The Academy of Motion Picture Arts and Sciences apologized today for "any aspect of the Oscar telecast" that may have been offensive.
After last month's Oscars ceremony, more than two dozen entertainment professionals complained in a letter to the Academy about jokes made at the expense of Asian children.
At a time when diversity has been at the forefront of conversation surrounding the awards show, celebrities including Ang Lee, George Takei and Sandra Oh expressed their disappointment in the show's "tone-deaf approach to its portrayal of Asians."
Today, an Academy representative responded in a statement.
"The Academy appreciates the concerns stated, and regrets that any aspect of the Oscar telecast was offensive," the statement reads. "We are committed to doing our best to ensure that material in future shows be more culturally sensitive."

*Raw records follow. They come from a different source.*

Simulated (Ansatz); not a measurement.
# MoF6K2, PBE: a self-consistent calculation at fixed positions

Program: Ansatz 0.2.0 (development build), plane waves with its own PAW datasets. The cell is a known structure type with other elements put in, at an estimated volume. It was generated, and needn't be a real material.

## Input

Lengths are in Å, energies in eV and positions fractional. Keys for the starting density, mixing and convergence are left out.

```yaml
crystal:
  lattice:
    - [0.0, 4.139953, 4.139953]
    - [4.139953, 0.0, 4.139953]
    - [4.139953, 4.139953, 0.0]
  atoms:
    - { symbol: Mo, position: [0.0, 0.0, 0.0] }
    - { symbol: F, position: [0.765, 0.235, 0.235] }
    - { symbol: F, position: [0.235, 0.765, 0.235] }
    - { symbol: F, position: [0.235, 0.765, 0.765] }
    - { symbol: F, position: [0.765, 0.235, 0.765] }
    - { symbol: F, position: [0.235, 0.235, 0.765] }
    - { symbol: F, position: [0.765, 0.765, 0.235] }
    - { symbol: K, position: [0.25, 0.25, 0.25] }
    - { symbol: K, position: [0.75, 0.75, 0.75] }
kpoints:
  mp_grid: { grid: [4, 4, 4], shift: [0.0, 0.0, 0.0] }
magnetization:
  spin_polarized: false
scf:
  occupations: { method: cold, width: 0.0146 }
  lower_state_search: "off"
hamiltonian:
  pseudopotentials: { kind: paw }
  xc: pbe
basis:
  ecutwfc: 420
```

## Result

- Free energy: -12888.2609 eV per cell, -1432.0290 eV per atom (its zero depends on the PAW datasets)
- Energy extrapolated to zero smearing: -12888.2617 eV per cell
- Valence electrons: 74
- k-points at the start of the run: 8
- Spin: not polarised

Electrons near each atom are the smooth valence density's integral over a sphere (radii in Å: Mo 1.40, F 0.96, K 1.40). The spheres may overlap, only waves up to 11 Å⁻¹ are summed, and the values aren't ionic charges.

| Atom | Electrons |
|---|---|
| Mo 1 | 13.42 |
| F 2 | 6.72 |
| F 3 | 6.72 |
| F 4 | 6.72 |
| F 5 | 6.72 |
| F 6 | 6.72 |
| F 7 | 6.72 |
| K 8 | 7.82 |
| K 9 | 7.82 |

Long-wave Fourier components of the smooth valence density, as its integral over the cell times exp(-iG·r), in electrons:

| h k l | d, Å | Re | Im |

During the telecast, host Chris Rock introduced three representatives from PricewaterhouseCoopers, the accounting firm that tabulates the show's votes. When three Asian children, whom Rock called "Ming Zhu, Bao Ling and David Moskowitz," took the stage, the Oscars host then said, "If anybody’s upset about that joke, just tweet about it on your phone that was also made by these kids."
In another bit, Sacha Baron Cohen compared people of Asian descent to Minions.
In the letter to Academy President Cheryl Boone Isaacs and the Board of Governors, the undersigned also asked for a "concrete" plan to ensure that the show is more racially sensitive in the future.
"We’d like to know how such tasteless and offensive skits could have happened and what process you have in place to preclude such unconscious or outright bias and racism toward any group in future Oscars telecasts," they wrote. "We look forward to hearing from you about this matter and about the concrete steps to ensure that all people are portrayed with dignity and respect."